I found these comments on "Star Dust" by a user named Bernhard on the sinatrafamily.com bulletin board (link):
"The record [Victor 27233] entered the Billboard Charts on December 27, 1940 (reached #7).
Sinatra and Dorsey recorded the song (which has music by Hoagy Carmichael, and words by Mitchell Parish, and was first published in 1927) on November 11, 1940. Since they were appearing in concert there at the time, this studio session took place at the Hollywood Palladium Theatre (6215 Sunset Blvd). The arrangement ... was supplied by Sy Oliver (with whom FS would later in 1961 record the "I Remember Tommy" album on Reprise).
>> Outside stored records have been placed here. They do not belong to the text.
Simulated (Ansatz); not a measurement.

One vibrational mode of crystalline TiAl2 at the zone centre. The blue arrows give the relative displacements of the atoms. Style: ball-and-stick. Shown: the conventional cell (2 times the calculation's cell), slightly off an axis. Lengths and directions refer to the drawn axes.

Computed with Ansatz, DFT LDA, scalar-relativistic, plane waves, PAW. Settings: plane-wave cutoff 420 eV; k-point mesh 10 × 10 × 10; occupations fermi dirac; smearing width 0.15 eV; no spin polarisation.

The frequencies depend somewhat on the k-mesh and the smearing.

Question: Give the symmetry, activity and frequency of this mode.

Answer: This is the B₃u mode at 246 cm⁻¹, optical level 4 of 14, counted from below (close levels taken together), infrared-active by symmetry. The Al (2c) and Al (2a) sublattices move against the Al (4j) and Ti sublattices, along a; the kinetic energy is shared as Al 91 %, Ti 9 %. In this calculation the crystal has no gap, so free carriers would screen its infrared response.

The orchestra personnel for the 11-11-40 recording as featured on that single is as follows:
Chuck Peterson, Ray Linn, Ziggy Elman (trumpet); Tommy Dorsey, George Arus, Les Jenkins, Lowell Martin (trombone); Fred Stulce, Heinie Beau (alto sax); Don Lodice, Paul Mason (tenor sax); Johnny Mince (clarinet & alto sax); Clark Yocum (guitar); Sid Weiss (bass); Joe Bushkin (piano); Buddy Rich (drums); Frank Sinatra (vocal); The Pied Pipers: Jo Stafford, Clark Yocum, Chuck Lowry, John Huddleston (vocal)."
An anonymous Guest added:
"While that is the complete personnel for the session—during which another song ("Not So Long Ago") was also recorded—not all of these played on "Star Dust." An actual listening reveals there is no brass, other than a Tommy Dorsey trombone solo interlude, and probably not the full complement of saxophones. Most of the song consists of Frank Sinatra's vocal, accompanied by a piano-guitar-bass-drums rhythm section and the Pied Pipers. Joe Bushkin plays celeste in the intro and ending. Jo Stafford does a wonderful short solo vocal ("Ah, but that was long ago, and now my consolation is in the stardust of a song.")"
@SeberHusky
Here's another incorrect release date added by you via the Add Missing Info and the Make Correction tools respectively. As already said in the Record Notes, the B-side was recorded on October 16, 1940 and the A-side was recorded on November 11, 1940. Thus the release date of "11 Nov 1940" can by no means be right. At best, deduced from the recording dates on http://www.78discography.com/vic27000.html, we can guess that Victor 27233 was probably released in December 1940.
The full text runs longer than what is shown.